Being English, I’ve often lamented a dearth of wargames representing English history. My woe is further compounded by the fact that as a Casual Wargamer my choice is further restricted to those games which have sensible caps on complexity and play time. I was therefore delighted when Jerry Taylor announced he was designing a game based on the Wars of the Roses, and further delighted when Columbia games did me the honour of sending me a review copy. The title it seems has changed to Richard III, one of the four monarchs England enjoyed during the wars which has the unfortunate side effect of making me hear Baldrick saying ”Oh dear, Richard the Third” in a deadpan tone whenever I think about the game. But it’s the play that matters, not the name, so on with the review.

The game is based on the same basic wargame system used in Hammer of the Scots, Crusader Rex and others but has obviously been tweaked for the new setting. Nevertheless, if you’re familiar with one of those games, learning this will be a breeze. Having said that, with 8 pages of clearly written rules (one of which is a scenario), the learning curve on this is not going to be particularly steep for anyone. It’s a block game so has a unique fog-of-war aspect: the forces consist of wooden blocks which are faced toward the owning player so the opponent is never sure exactly what is where. The game is played over three campaigns. At the start of each one, both players get a hand of seven cards with different operations values and a few events for good measure. Each turn both players play a card and spend the ops: one point can muster a new unit from your pool, providing you control its deployment area, or move a group of blocks around the map. In a contested area there’s a battle: all the blocks are revealed and then strike in a fixed order. Each block has a letter, A-D which determines when they strike and a number from 1-4 which they must roll equal to or less than to hit and they get one dice per step. Damage is removed in terms of steps so blocks get weaker as they absorb hits Most of the changes from Hammer of the Scots are in the combat rules. Now, all hits must be taken in one go on the strongest enemy block. There’s also a charge rule which allows a few select blocks to pick their targets, at the cost of the target getting a free attack back if it survives. Finally the senior Royal block on each side plus the Earl of Warwick are allowed to make a treachery roll instead of an attack - they pick a block with a treachery number and roll a number of dice equal to that value (1-3) and if all the dice come up evens, it changes side. At the end of each campaign each player counts the nobles they control and the player with the most becomes King. The player who is King at the end of the third campaign is the winner.

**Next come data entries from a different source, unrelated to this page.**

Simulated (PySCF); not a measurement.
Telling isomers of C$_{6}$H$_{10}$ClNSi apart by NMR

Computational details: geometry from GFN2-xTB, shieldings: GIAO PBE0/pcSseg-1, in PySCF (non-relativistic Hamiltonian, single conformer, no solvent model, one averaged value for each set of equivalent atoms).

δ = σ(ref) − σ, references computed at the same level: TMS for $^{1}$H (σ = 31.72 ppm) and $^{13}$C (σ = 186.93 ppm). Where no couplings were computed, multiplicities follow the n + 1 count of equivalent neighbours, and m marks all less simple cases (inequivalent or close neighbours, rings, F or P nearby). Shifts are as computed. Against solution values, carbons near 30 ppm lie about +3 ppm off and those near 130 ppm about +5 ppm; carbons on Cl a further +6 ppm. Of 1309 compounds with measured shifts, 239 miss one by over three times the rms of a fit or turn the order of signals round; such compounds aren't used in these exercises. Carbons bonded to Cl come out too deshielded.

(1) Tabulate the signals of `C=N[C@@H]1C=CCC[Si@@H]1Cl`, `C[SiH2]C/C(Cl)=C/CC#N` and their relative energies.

Physical production quality is the same as all other Columbia games. You get a lot of wooden blocks, a sheet of stickers for you to attach to said blocks, a black and white paper rulebook, some dice, some flimsy cardboard cards that won’t fit in card sleeves and a thin cardboard board that won’t lie flat easily without a plexiglass cover. What differentiates Richard III from its predecessors is the quality of the art which is really very good and, as a bonus, perfectly clear and functional too. It’s amazing how much information they’ve managed to cram onto the block stickers and yet still leave them legible and easy on the eye. A small issue in my copy was that a number of the white blocks had smears of blue or red colour on them which is obviously no good if you’re trying to play up the fog of war effect because it leaves a block immediately identifiable. However a little gentle work with some fine sandpaper sorted out this problem nicely.

As a veteran of several other Columbia titles, what struck me most about this game when I started to play it was how fast it played. There is virtually no downtime and aside from a little inevitable thinking time most orders can be executed on the map quickly and easily. The only thing that slows the pace down is the combat and for various reasons there often isn’t loads and loads of combat in the game, especially at the start of a turn. Because the game resets after every campaign, bringing dead “treacherous” nobles back to life but not “rose” nobles (which have no treachery value) and royal heirs it rapidly becomes apparent that a primary aspect of the game strategy is hunting down and killing those “rose” nobles in order to permanently decrease the block count of nobles that your opponent can use during usurpation. The reset also means that initial turns are spent building up forces and maneuvering to attack. The upshot of all this is that the whole game plays incredibly fast for a title of this nature: experienced players should be able to finish a game in two hours without problem, and I can’t imagine a game stretching to three hours unless it’s a first-time learning excercise. In addition Columbia have thoughtfully provided a couple of scenarios to download for one-campaign games that take no more than 30-45 minutes to play. Truly this is a historical wargame that anyone could find the time to learn and play.

The mustering and maneuver aspect that takes up the early parts of each campaign are fascinatingly open-ended for a game of this type. There’s always a variety of tensions you’re going to come up against when trying to make your decisions: for example, newly-mustered blocks cannot move but will need to be protected if they’re in range of enemy units, since single blocks make easy pickings but at the same time you’ll want to make early musters wherever possible because if your enemy moves blocks into a territory, no musters will be possible there. You want your “rose” nobles on the board of course so that they count in your favour and can enter combat without fear of treachery, but you’re always being tugged toward leaving them out of danger because their loss can be so catastrophic. The board itself is wide and features ports for sea movement which, combined with a few nasty event cards, means units can suddenly end up in areas you didn’t entirely expect. Timing of your attacks is also vitally important: leave it too long and the enemy will have gathered his blocks in groups and be too strong. Too quick and you risk a few unlucky dice undermining your attack and leaving you on the loosing side. The game packs an awful lot to think about into a very compact framework.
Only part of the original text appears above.